Capital Public Radio

Here's your daily briefing...

Brand new session, same old issues: Lawmakers return to work today as a brand new legislative session gets underway in Sacramento. Democrats hold wide majorities in both houses and the governor’s office. Potholes and California’s exorbitant cost of housing remain perennial issues lawmakers vow to tackle. Again.

Filling cavities in Denti-Cal funding: There’s a political showdown in Sacramento over the state’s underfunded dental insurance program for the poor. In something of a turn-around, Republicans are urging that the program receive more money and urging officials to take the cash from the proceeds of newly raised tobacco taxes.

Becerra put forward as new AG: With Kamala Harris joining the US Senate in Washington D.C., legislators will be considering Governor Jerry Brown’s pick, U.S. Representative Xavier Becerra as the state’s next attorney general.

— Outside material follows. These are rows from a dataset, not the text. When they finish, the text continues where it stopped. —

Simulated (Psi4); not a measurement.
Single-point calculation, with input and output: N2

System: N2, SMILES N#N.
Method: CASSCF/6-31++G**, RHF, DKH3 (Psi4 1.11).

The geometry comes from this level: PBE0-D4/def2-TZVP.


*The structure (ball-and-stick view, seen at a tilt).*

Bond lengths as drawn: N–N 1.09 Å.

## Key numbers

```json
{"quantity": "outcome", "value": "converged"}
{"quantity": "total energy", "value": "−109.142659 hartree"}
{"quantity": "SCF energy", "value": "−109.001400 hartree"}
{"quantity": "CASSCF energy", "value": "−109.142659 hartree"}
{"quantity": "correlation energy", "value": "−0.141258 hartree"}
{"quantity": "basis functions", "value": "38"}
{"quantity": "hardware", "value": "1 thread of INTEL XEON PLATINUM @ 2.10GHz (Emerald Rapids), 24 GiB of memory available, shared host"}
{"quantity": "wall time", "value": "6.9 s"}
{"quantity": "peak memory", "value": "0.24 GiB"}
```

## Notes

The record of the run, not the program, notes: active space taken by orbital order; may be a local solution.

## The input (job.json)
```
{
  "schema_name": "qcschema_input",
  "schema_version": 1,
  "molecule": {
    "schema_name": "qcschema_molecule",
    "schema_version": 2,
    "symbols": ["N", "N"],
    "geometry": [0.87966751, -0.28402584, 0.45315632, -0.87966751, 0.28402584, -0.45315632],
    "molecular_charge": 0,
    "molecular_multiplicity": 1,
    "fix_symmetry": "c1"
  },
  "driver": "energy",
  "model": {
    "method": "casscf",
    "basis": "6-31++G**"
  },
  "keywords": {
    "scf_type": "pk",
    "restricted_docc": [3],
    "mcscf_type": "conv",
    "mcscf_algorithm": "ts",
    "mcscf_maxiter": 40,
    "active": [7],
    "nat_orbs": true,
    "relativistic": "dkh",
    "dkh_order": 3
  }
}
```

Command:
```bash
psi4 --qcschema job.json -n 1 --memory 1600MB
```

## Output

Simon says ‘go snow’: Despite record precipitation in October and some good soakers in November and December, California’s first official monthly snow survey provided underwhelming results. According to measurements taken by hand, the current water content in the snow piled up in the Sierra stands at just 53 percent of normal. Electronic measurements suggest the figure is closer to 70 percent. Those figures might be a lot different in a week’s time as heavy rain and snow is expected over the next seven days.

Keep on truckin’: Those dependent on State Route 299 are going to have to endure painfully long detours for at least an extra week. Caltrans estimates that the highway, buried since Dec. 12 beneath 100,000 tons of rock, won’t reopen until Jan. 15 at the earliest. The slide is about halfway between Weaverville and Willow Creek.

And on KQED’s California Report: California lawmakers hire former US Attorney General Eric Holder to represent legislature as state Democratic leaders prepare to go toe-to-toe with the incoming Trump Administration. A lawmaker’s editorial on a law decriminalizing child prostitution generates a firestorm. Snow survey comes in low, and a bill in the legislature addresses the so-called precariat, the 3.5 million California workers with no set work schedule, living on and often stumbling into poverty. The bill would require employers to offer new hours to existing part-time workers before they could hire new part time workers or outsource the hours to contract workers.